I have a big array, iterating and doing my work over it takes about 50ms. App i am developing will run on tegra3 or other fast cpu. I have divided my work for four threads, using pthread, i have taken width of my array, divided it by total core count found in system, and i am iterating for 1/fourth of array in each thread, everything is ok, but it now need 80ms to do the work. Any idea why multithread approach is slower than single thread? If i lower cpu count to 1 everything is back on 50ms.
for(int y = 0; y<height;y++)
{
for(int x = 0; x<width; x++)
{
int index = (y*width)+x;
int sourceIndex = source->getIndex(vertex_points[index].position[0]/ww, vertex_points[index].position[1]/hh);
vertex_points[index].position[0]+=source->x[sourceIndex]*ww;
vertex_points[index].position[1]+=source->y[sourceIndex]*hh;
}
};
i am dividing first for loop of above code into four parts based on cpu count. vertex_points is a vector with positions.
so it looks like
for(int y=start;y<end;y++)
and start/end vary on each thread
Thread startup time is typically on the order of milliseconds - that's what's eating your time.
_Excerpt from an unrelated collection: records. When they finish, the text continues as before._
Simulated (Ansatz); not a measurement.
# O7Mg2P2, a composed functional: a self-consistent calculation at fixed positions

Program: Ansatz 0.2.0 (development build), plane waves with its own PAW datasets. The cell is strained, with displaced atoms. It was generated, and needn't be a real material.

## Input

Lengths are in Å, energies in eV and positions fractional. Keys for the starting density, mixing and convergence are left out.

With that in mind, 50 ms is not the kind of delay I'd worry about. If we were talking 5 seconds, that'd be a good candidate for paralellizing.
If the loop needs to be performed often, consider a solution with threads that are spun up early on and kept dormant, waiting for work to do. That'll run faster.
Also, is the CPU really 4-core? Honest cores or hyperthreading?